The creation of the special maritime force had been necessitated by the operationalisation of China-Pakistan Economic Corridor, which is expected to lead to a surge in maritime activity at Gwadar — the nodal point for CPEC — and the sea lanes. This has in turn increased the maritime susceptibilities there.

A senior PN official said the TF-88 would comprise ships, Fast Attack Craft, aircraft, drones (unmanned aerial vehicles), and surveillance assets. Additio­nally, marines would be deployed at sea and around Gwadar for security operations.

“The task force would be a force multiplier for overall security of CPEC. The land route has already been secured by Special Security Division and now Gwadar, the centrepiece of CPEC, will also be safe and secure,” Chairman Parliamentary Committee on CPEC Senator Mushahid Hussain said.
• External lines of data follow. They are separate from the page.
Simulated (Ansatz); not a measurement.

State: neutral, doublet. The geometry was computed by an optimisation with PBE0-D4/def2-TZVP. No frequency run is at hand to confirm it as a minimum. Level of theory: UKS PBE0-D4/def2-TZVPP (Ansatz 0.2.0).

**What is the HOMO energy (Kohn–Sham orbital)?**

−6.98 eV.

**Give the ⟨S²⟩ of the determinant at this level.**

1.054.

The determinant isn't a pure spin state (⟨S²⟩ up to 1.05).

TF-88 would be commissioned this week.

“Pakistan Navy is ensuring maritime security of CPEC and Gwadar port through the deployment of available assets,” the navy officer said while talking to Dawn about the new force. “We are fully cognisant of the challenges to security of CPEC and Gwadar port.” Chal­lenges to Pakistan’s maritime security have traditionally come from India. But Chinese involvement in Gwadar port and launch of CPEC has complica­ted the security environment. India sees Gwadar as a foothold for China in the Arabian Sea and as a counter-strategy to threats at Malacca. Therefore, India is alleged to have stepped up its activities in the broader region surrounding Gwadar to undermine the project.

The botched attempt by an Indian submarine to intrude into Pakistani waters when shipping activity under CPEC began at Gwadar last month has been pointed out by Pakistani observers as an indicator of Indian intentions.

Similarly, it is feared that the CPEC maritime traffic may face non-traditional threats, which include maritime terrorism, drugs and arms trafficking, human smuggling and piracy. The region is already grappling with most of these problems.

Presence of extra-regional forces and their interests, which could be threatened by the new port, heavily factored in the consideration of Pakistani strategists, who developed threat perception and strategised the responses.

The complex security scenario, it is said, increases risks for the sea traffic because of which cost of insurance of the cargo has gone up exponentially.

Security is undoubtedly a crucial factor for the success of CPEC, but the Chinese government has been very particular about it. Chinese officials have invariably insisted in their interactions with Pakistani interlocutors on provision of safe and secure environment for the corridor.

It should be recalled that the fourth Pak-China joint naval exercise held in November, which was aimed at promoting maritime security and stability in the region, specifically focused on challenges to CPEC in security domain. Navy has also raised a Coastal Sec­u­rity and Harbour Defence Force for tac­kling threats along the coast and statio­ned a Force Protection Battalion at Gwadar for protection of Chinese workers.